Greece was a democracy. Rome was a republic (also a form of democracy) which gave the vote to citizens of Rome. Even India is noted for having an early democratic form of government. Then democracy disappeared from the face of the earth for centuries. There were kings, there were queens, there were emperors and pharaohs, chieftains and popes. Almost every nation had one form of authoritarian government or another. People, ordinary people like you and me, were subjects. Our ruler may have been enlightened or frightening, greedy or benevolent; it did not matter what the nature of the ruler was, subjects had to do as they were told. Lots of people languished in prisons without ever being charged with a crime. Even subjects caught for crimes that seem relatively minor today were sometimes hung or severely punished. Life was hard and people longed for freedom. They longed for dignity. They longed to have an opportunity to be prosperous.
Sometimes we have to remember the past to realize how lucky we are to live in a free and enlightened nation like America in the 21st century. We take our freedoms for granted. We are upset when our government seems to withdraw or limit any of our freedoms. People are angry with the number of new laws that are passed to keep us safe from ourselves, rules about restraints in vehicles, rules about foods, rules about smoking and drinking, and rules about texting and talking on the phone in the car. Where will it end we ask?

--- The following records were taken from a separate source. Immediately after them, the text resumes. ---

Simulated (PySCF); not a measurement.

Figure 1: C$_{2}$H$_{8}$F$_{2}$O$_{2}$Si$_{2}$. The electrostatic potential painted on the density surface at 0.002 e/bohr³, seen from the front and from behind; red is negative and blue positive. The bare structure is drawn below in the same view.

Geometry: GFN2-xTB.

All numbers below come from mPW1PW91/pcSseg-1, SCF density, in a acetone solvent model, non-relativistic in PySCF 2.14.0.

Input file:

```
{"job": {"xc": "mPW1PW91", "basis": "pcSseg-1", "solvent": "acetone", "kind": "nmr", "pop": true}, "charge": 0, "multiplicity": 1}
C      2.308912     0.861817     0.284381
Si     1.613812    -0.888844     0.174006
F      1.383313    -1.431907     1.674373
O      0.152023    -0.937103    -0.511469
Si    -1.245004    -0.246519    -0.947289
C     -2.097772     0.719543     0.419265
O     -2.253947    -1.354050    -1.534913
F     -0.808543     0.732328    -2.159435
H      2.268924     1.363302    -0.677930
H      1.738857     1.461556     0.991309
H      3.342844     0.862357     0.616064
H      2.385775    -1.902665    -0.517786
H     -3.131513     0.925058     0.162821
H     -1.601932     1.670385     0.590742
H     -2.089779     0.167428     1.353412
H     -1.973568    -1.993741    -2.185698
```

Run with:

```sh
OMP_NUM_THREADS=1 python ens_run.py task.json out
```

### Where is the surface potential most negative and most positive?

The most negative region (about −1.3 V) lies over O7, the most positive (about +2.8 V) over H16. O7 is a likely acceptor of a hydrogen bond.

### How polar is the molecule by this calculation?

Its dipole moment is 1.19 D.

We must admit, however, that there are certain rights that are fiercely defended even in these “nanny state” days. We still zealously defend our right to free speech, even though we would sometimes prefer not to honor the same right for others. Our government does not usually arrest us for our opinions unless there is a perceived threat of violent action in there somewhere. We strongly defend our right to bear arms and so far our government has bent over backwards to keep even assault weapons generally available in response to the hue and cry of gun proponents.
The one right we do not defend quite as strongly is our right to vote. Even though this is a right that is not enjoyed by people in many places around the globe we find reasons to avoid voting. We say we are frustrated that nothing ever changes. We say that our one small vote can’t really make a difference. We argue that the Electoral College really elects the president, that this is anti-American and elitist and therefore we refuse to vote in protest. Even worse, we just can’t be bothered. Our forefathers allowed only property owners to vote. As recently as the 1950’s some Americans were not allowed to vote or were subjected to such strict voter poll requirements that they found it impossible to qualify to vote. Republicans are passing laws in a number of states this year, in 2012, that require things like a photo ID to vote, things which are difficult for some Americans to get because of costs or transportation needs, or lack of a birth certificate (which is often lost).
With voter rights once again being challenged, this time in the name of “voter fraud”, it is more important than ever to vote. If you don’t exercise your right to vote (a right people are dying for) then you have no right to complain about our government. It is not just your right to vote in a democracy; it is your hard-won duty to exercise your right to vote. It would be wrong to suggest that people just winning their voting rights through demonstrations and even wars are winning something that is not worth having once it is won. It is essential to vote, especially in this year when America is choosing whether it wants to be a business (Republicans) or whether our America will fulfill our social agenda in the context of balanced budgets (Democrats). This year our election involves a real choice and it is a very close election.
Vote! Voting is a privilege that is not shared by all the peoples around the world. If you are lucky enough to live in a nation where you can vote in a legitimate election then you really need to exercise your right to vote. Vote! Don’t forget; don’t be too busy; don’t be too disillusioned; don’t let them stop you with voter ID laws. Vote! (But only once, please.) No matter who tries to influence your vote and no matter how hard they try, you cannot be forced to vote for a particular person. You still get to choose who you want to vote for. Vote!